With the R5xx series of desktop processors ATI took the decision of having a design where they could change the ALU to texture ratio from 1:1 to 3:1, however NVIDIA are still scaling their texture units with the number of ALU pipelines - while we suspect that NVIDIA's decision is largely based on the current development path of the G7x series and may change with their next generation parts, this does currently mark a clear differentiation between ATI and NVIDIA's development paths. It also appears to be the case that ATI have settled on 16 texture units with the, completely separate, R520/R580 and Xenos (XBOX 360) developments. Can you give us an understanding of why you have settled on this number of texture units when your competition is still scaling upwards?

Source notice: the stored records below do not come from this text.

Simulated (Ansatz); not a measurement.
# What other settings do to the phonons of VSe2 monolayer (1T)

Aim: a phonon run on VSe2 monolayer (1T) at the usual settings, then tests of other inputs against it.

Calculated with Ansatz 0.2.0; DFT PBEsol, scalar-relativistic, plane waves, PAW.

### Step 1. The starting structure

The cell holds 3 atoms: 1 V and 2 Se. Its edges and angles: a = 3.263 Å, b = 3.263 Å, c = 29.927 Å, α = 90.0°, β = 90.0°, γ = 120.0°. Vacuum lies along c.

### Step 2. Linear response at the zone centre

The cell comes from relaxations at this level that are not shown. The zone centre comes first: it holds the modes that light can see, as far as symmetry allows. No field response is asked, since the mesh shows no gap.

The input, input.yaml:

[Eric Demers] I really can't comment on NV's architecture, since I don't know how scalable a design it is. However, for us, we've designed the shader core to have a linear ALU scalability. We can do, 1, 2, 3, 4, etc... ALUs. We decided upon 3 based on the latest applications profiles (we used FarCry, HL2, D3, 3dmark05 and a few others for basis check), to give the best "bang for the buck". More would of cost more and not given as much, less would of not maximized the performance per area. As for the number of texture units, it's more based on available BW. The actual amount of memory BW per engine clock hasn't drastically changed since our 9700 products (ratio close to 3:4, now 7:8), but the textures have been more and more BW consuming (64b texels, larger 2kx2k or even 4kx4k textures are becoming more common). Consequently, if we scaled up the number of texture units, we would have been somewhat unbalanced compared to previous products, and with textures consuming even more BW, it would have been unbalanced for us.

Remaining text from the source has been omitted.